When Financial Plan meets Panic
- Rattan Deep

- 2 days ago
- 3 min read
Updated: 1 day ago
While planning, we acknowledge that markets are irrational in the short run. So we create a set of principles like not checking the portfolio too often, letting compounding do its work, and staying long-term focused. These principles reflect years of accumulated wisdom, ours and that of our advisors. In those moments, we are calm, grounded, and clear. We know exactly what to do.

But then war breaks out, the market falls and the portfolio is down 15–20%.
Suddenly, a different version of us shows up.
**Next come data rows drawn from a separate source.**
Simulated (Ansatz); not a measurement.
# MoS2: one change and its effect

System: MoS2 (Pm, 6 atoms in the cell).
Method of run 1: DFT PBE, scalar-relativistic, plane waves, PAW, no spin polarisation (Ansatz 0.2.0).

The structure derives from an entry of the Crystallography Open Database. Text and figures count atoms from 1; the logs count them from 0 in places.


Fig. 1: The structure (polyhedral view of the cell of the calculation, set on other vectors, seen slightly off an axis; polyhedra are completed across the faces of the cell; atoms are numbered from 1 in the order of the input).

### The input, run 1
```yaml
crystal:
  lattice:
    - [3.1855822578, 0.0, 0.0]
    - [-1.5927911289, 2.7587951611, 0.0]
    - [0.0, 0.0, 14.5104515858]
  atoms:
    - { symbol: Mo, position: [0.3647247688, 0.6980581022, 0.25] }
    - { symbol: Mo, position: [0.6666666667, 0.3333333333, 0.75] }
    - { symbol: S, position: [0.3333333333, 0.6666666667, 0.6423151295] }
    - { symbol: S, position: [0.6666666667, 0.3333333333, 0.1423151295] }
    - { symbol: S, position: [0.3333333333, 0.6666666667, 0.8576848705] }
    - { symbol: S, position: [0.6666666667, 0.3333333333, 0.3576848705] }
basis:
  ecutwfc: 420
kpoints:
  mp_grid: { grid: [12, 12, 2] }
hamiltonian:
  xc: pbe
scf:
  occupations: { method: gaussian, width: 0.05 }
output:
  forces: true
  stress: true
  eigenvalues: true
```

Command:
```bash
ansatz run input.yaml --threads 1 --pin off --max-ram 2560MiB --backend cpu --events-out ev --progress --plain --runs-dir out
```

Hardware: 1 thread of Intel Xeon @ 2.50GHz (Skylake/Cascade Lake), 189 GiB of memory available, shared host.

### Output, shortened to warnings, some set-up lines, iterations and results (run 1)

We all display our own signs of panic. Mine are familiar. I start checking my portfolio and my clients’ portfolios multiple times a day. I switch on business channels. I follow the expert of the day. I read every bearish headline with a sinking feeling. Slowly, I begin constructing rational-sounding arguments for why this time is different, and eventually, I convince myself that everything is about to come crashing down. Even outside finance, things change. I start speaking more in Hindi or Punjabi, and those who know me will understand what that usually signals.
Now, before we dismiss this second version of ourselves as irrational, it’s important to understand something. It isn’t. In fact, it is frighteningly articulate. It builds arguments so persuasive that the calm, principled version of us struggles to respond.
This is the second self. And every investor I’ve met, read about, or worked with carries both of these selves within them.
The first self creates the investment plan in moments of peace and clarity. The second self has to live with that plan when the world feels like it’s on fire. And the uncomfortable truth is that they are almost different people. The first self makes promises the second self cannot always keep, not because it is weak or undisciplined, but because it is operating under entirely different conditions.
In investing, we talk a lot about having a process and strong principles. What we talk about far less is that having a process and being able to follow it under pressure are two completely different skills. The first is intellectual. The second is emotional. And it is naive to believe we will remain perfectly undisturbed, unmoved by fear, or immune to uncertainty.
I used to read about great investors like Warren Buffett and Charlie Munger and think this level of temperament was something to admire from a distance. I no longer think that. I now see it as a precise description of the gap most investors and advisors spend their entire careers trying, and often failing, to close.
Nobody can teach us how to bridge this gap. It has to be earned slowly by observing ourselves honestly across multiple market cycles, until we understand our second self well enough to recognize it when it arrives.
All of us panic at some point. The goal is not to eliminate panic or become fearless, but to understand fear deeply enough that when it shows up, it does not overpower clarity. We need to identify its signs. I’ve shared mine. You need to discover yours.
At R&D Capital, we try to build a simple but practical layer into this. When markets fall and the urge to act becomes strong, we take a pause. Not to avoid action, but to create space between impulse and decision. In that space, we speak to our sounding board before making any move. Often, that one conversation is enough to separate fear-driven reactions from process-driven decisions.